Creating a Monthly Giving Program: A Solution to Donor Retention and Financial Sustainability

Part 1 in Creating a Monthly Giving Program

David Mersky sqLast Saturday evening, we went out to dinner with friends with whom we went to college more than 50 years ago. One friend asked me if there was something new in fundraising. I wondered what she meant. She told me that they had made a modest—for them—first-time gift to a local agency and shortly after the check was received, they received a phone call to thank them. They said that this had never happened before and they assumed there must be some new theory in fundraising.

In order to help them understand what was going on, I began to explain to them the crisis in donor retention. According to the Fundraising Effectiveness Report, which was published late last year, fewer than 2 of 10 new, first-time donors renew their support of nonprofits and barely 6 of 10 repeat donors are retained. For every 100 new donors which your organization may have gained last year, you likely lost 103. For every $100 realized, you lost $95.

This crisis in donor retention threatens nonprofits in ways that a generation ago were unimaginable. One increasingly common solution to donor retention and financial sustainability is creating a monthly giving program, the focus of this series. But, in order to understand the importance of donor retention, we must consider why eight of ten first time donors simply ignore future requests?

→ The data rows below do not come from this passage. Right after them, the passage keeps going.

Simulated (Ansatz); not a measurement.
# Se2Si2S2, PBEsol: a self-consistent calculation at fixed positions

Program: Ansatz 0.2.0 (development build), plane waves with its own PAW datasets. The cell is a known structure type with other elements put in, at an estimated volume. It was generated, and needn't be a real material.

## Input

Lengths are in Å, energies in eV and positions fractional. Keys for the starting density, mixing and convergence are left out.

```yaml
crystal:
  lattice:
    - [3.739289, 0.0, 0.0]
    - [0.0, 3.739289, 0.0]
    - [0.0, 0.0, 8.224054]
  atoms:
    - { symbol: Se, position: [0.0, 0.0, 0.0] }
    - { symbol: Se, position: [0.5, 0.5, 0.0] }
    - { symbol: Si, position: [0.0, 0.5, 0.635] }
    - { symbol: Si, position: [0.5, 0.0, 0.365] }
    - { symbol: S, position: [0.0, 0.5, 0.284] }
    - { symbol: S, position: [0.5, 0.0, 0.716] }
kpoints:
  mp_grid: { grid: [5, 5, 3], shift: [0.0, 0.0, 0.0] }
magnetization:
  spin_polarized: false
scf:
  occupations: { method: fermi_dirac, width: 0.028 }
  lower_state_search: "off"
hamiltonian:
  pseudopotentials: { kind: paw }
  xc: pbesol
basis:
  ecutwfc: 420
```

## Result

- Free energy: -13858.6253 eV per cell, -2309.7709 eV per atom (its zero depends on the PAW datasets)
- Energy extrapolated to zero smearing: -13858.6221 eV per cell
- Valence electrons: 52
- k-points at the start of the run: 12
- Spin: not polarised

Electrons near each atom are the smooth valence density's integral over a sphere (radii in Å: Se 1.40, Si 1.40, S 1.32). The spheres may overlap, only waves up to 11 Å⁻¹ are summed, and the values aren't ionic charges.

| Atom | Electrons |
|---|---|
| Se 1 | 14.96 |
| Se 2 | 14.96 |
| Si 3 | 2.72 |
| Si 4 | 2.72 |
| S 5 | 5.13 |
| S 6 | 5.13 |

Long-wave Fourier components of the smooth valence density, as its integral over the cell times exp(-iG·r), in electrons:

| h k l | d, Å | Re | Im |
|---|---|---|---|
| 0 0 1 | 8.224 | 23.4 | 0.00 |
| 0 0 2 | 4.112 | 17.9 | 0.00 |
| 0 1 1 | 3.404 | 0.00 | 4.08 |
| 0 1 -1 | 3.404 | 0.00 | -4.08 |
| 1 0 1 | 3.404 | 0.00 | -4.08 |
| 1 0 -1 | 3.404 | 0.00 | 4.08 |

Ultimately, it is all about a failure to communicate and nurture commitment. Since, failure is not an option, consider what my friend, Roger Craver wrote in his remarkable book, Retention Fundraising, about the key drivers of donor commitment. A donor:

  • perceives your organization to be effective in trying to achieve its mission.
  • knows what to expect from your organization with each interaction.
  • receives a timely thank.
  • Is provided opportunities to make his or her views known.
  • is given the feeling that he or she is part of an important cause.
  • feels his or her involvement is appreciated.
  • receives information showing who is being helped.
  • appreciates that you ‘know’ him/her (from spelling the name right to acknowledging the donor’s giving history).
  • sees that you respect his/her stated preferences (e.g., method/frequency of contact).

An additional way to nurture commitment which will greatly enhance donor retention is the creation of a group of monthly givers which some organizations call sustainers. Research demonstrates that monthly donors are more likely to give more, become major donors and make bequests and other planned gifts.

This year, I plan to devote my efforts to a series of monthly articles which will provide you and your organization with strategies to solve the donor retention malaise through a disciplined program to encourage monthly donors who become the key to sustaining your enterprise. You will learn:

  • What is Monthly Giving, How Does It Work and Why It Matters
  • How to Organize for Monthly Giving Success
  • Getting Board and Staff Buy-in–Managing Expectations to Look at Long-Term Impact
  • The Infrastructure You Will Require to Launch Your Program
  • A Step-by-Strep Plan to Ask for Monthly Gifts
  • Monthly Donor Acquisition
  • Getting more Money from Your Monthly Donors
  • Keeping Your Monthly Donors and Growing Your Program

Monthly donors’ lifetime value—the only metric that truly matters—outstrips every other class of donor to your organization. This series will show you how to get started to assure the financial sustainability of your organization.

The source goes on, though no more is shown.